Leitner box

leitner-box.jpg

A problem:

We leak memories. In school, we stock up knowledge and understanding — but it evaporates. Forgetting is quick and brutal, and impedes future comprehension.

We leak memories even of things that we value. College, for me, was a never-ending series of wows! (It probably helped that I picked my classes mostly on whim, based on which struck my interest.) And yet I can hardly remember anything from my history degree. I learned this the hard way when I tried to teach a European history class, and couldn't remember any of the delightful little stories I had obsessed over in college. Sometimes, now,  I flip through my class books, and can't believe I've ever read them — there's just no memory there.

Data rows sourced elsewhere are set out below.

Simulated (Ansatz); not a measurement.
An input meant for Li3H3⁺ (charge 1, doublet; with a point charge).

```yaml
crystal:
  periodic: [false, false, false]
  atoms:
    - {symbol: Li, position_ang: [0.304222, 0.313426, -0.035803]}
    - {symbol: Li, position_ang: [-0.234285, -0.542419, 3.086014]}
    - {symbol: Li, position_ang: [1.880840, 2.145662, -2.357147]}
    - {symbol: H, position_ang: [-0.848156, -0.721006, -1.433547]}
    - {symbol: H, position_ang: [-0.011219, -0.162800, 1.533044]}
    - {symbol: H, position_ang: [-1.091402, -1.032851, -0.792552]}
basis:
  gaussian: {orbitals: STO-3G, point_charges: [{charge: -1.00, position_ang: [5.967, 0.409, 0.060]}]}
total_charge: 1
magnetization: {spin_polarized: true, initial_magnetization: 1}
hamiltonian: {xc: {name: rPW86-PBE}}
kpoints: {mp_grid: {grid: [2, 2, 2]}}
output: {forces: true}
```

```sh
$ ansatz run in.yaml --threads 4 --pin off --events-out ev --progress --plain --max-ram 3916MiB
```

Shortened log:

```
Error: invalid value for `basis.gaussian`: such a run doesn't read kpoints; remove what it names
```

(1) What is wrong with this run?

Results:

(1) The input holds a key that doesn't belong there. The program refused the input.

We're not even asked to value what we learnIn school we learn, and learn, and learn, but we're not given a chance to determine what things, specifically, we love.

Our basic plan:

Students keep, and regularly review, a collection of what they've found most valuable, or interesting, or wonderful, or important.

Each day each student adds to their collection, creating 1–2 flash cards that encapsulates what they've learned that they most love. Flash cards are made elegantly (however the student defines that) and are stored in a Leitner box.

Each day each students reviews their collection, using a spaced repetition system wherein newer cards get reviewed more frequently, and older cards get reviewed less frequently.

Over weeks and months, everything that students enter into their Leitner boxes gets engraved in their memories: they carry around their favorite knowledge wherever they go, and will for the rest of their lives.

The act of reviewing can be a delight: a chance to re-taste some tasty bits of knowledge and to re-visit their past selves ("Why did I ever think this was interesting?!"). It's also a chance to combine knowledge in new arrangements, making connections between information that was previously unrelated.

Eventually, we may transition the cards to a computerized spaced repetition system, like Anki.

Our goals:

Theologian James K. A. Smith writes:

our identity is shaped by what we ultimately love… what, at the end of the day, gives us a sense of meaning, purpose, understanding, and orientation to our being-in-the-world.

Our hope is that the Leitner boxes provide a chance for students to consciously ponder and freely choose those things, and to reflect on them more deeply (and ultimately build them into themselves).

Thus the goals for this really are that students experience more autonomy in school, see what they learn in school as an opportunity to build themselves, and ultimately care more deeply about what they learn.

If you walk into our classrooms, you might see:

Students slowly going through their day's reviews, smiling in reverie.

At the end of the day, the whole class pausing for ten minutes to reflect on what they've learned, and to carefully make two flash cards out of the choicest bits.

Some specific questions:

  • Each kid should get a specific box, but what sort of box that is, and how it looks (or is decorated) should be up to the individual student.
  • "Flashcard" connects soul-crushing tedium, but these flashcards are exactly the opposite! Should we avoid the word "flashcard"?
  • 1–2 cards per day — is that a good number?